In November, 2014, Billy Joel received The Library of Congress Gershwin Prize for Popular Song. In 2014 he also received the once-in-a-century ASCAP Centennial Award, presented to American music icons in recognition of their incomparable accomplishments in their respective music genres and beyond
So, what is Billy Joel pop/rock icon and ex-husband of “Uptown Girl” and supermodel Christie Brinkley doing in the accounting chapter? Well, Joel apparently never took accounting or knew enough about its basic principles to be an informed consumer of his own financial information. How can we tell? Because if he had understood how to read an income statement or balance sheet, he might not have found himself on the verge of bankruptcy in 1989.
In 1989 Billy Joel filed a $90-million lawsuit against his former manager, Frank Weber, for mishandling his income and expenses. According to the court documents, just two of the charges were the following:
- Weber double-billed Joel for music videos, cheated him on expenses (including travel and accounting fees), and mortgaged Joel’s copyrights for $15 million without disclosing it on Joel’s financial statements.
- Weber caused phony financial statements to be issued to Joel, which painted an unrealistic picture of Joel’s finances and the value of his investments and failed to reflect liabilities, guarantees, loans, and mortgages on the financial statements.
How was Joel supposed to have known this was happening and prevented it? How could understanding something about accounting have helped him? How can it help you?

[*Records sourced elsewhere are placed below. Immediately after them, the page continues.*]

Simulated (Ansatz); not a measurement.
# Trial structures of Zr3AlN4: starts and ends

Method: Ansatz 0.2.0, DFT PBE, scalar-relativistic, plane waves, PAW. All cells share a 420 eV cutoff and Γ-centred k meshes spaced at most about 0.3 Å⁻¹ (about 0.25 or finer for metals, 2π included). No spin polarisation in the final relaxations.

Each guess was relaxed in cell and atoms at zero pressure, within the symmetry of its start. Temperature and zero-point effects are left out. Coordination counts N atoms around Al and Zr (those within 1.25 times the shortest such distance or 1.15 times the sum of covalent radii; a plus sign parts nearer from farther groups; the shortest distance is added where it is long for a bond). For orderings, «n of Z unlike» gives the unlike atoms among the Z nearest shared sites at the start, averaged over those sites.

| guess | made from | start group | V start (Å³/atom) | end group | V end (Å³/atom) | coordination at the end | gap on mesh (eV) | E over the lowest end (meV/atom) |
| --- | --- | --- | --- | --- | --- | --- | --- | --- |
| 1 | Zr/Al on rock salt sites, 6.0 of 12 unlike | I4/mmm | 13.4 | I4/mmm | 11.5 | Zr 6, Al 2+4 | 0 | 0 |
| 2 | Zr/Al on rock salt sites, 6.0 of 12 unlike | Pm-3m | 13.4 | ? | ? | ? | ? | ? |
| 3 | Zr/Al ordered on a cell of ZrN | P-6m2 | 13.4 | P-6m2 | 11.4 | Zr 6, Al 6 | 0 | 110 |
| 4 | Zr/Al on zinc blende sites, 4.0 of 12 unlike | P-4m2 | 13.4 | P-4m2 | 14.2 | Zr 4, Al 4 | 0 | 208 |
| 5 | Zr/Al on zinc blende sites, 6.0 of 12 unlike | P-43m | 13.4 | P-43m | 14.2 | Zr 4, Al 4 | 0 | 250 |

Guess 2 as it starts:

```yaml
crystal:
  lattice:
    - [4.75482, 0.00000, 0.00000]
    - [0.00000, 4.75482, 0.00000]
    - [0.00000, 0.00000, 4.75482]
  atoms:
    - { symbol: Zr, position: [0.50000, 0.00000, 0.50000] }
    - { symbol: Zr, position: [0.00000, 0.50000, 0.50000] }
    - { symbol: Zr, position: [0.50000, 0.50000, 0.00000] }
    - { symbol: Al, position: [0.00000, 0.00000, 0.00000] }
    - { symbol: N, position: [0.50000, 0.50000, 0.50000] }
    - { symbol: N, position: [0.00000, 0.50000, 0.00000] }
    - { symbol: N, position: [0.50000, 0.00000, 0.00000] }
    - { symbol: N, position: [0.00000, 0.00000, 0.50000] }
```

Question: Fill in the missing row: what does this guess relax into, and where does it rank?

In order to ask a question, you have to possess enough knowledge about a subject to know what to ask. Even understanding how to compare financial statements between multiple periods could have helped. Knowing what should have appeared on the various financial statements might have helped Joel spot gaps and missing information. Does that mean that understanding accounting protects you (or Billy Joel) from unethical business practices? Unfortunately, if someone is determined to act unethically, they’ll probably find a way. Nonetheless, becoming an informed consumer of financial and accounting information can teach you what to look for, tip you off to irregularities, and reduce your likelihood of being a victim of others’ financial dishonesty or mistakes. In short, there are many good reasons to study accounting even if you don’t plan to be an accountant.
Throughout this chapter you will learn about key financial statements, financial ratios, measures of corporate financial health, and some of the ethical issues surrounding accounting practices. By the end, you might not be a rock star, but you’ll be a more informed user of financial information—without learning the hard way!